Coda File System

RE: Venus dying on file create by xemacs or Star Office 5.0 (new problems)

From: <mattwell_at_us.ibm.com>
Date: Wed, 23 Jun 1999 15:58:21 -0400
Peter,

I did as you suggested and mailed off the log to you but it never
left the machine I mailed it from due to a misconfiguration. I just
noticed this yesterday. If you are still interested I still have it.
However in the meantime I have tried a couple of things.

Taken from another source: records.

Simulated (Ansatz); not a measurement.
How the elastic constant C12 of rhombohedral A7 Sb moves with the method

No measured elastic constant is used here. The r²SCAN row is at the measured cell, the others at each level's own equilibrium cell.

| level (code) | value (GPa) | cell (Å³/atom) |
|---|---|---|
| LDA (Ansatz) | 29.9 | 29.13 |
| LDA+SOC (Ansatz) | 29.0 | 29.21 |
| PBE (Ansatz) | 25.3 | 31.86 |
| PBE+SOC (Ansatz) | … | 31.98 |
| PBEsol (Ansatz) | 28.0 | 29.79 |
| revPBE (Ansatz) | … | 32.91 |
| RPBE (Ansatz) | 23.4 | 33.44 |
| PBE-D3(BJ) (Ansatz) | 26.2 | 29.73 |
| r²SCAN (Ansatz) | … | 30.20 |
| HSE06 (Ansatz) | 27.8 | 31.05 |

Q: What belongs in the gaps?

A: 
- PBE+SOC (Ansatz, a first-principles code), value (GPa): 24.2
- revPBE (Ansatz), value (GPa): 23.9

I obtained the latest source and managed to get it to compile
far enought to produce a venus binary. I installed that and it
worked much better. I was able to (for the first time) save a file
from StarOffice. Great! Unfortunately I started to have some
other problems. For no good reason I can see I began to get
conflicts. The repair utility refuses to operate on the conflicts.
I have a token and I am the coda "superuser." If I use the
cfs beginrepair filename command I get the directory and
am able to view the local and global files. I don't know how
to proceed at that point. A cfs endrepair filename causes the
directory to revert to a "broken file. So I re-installed coda and
started clean.

So far so good. Then I went to put all the files back into
their volumes. I am using tar remotely from a client. This
started fine but then coda started spitting out cache overlow
messages. Note that there was plenty of space left and
a df was reporting negative numbers on the coda
filesystem - a very nice feature BTW. Then tar started
complaining about "unable to create file - filesystem full"
or something like that. So it would create a few files and
then skip a few. I think that, if possible, venus should at
this point block on serving the files until the server catches
up with its requests. By writing a little script that sends the
tar process a STOP signal, waits a second, then sends
a CONT signal, waits two seconds etc. I was able to
sucessfully untar my tape!

Here are the possible sources of problems I can see:

1. weak server machine (P100, 8meg ram)
2. venus is of a younger vintage than the server binaries
3. I used 2Meg for the log value - the script suggested
    that amount but the default in the square brackets is 12M.
    Is the 2Meg value a typo in the script or is 2M o.k. for
    serving 3gig with a 130M DATA partition. All partions
    are bigger than than the values given to the setup
    script, e.g. 140M for DATA, 3M for LOG.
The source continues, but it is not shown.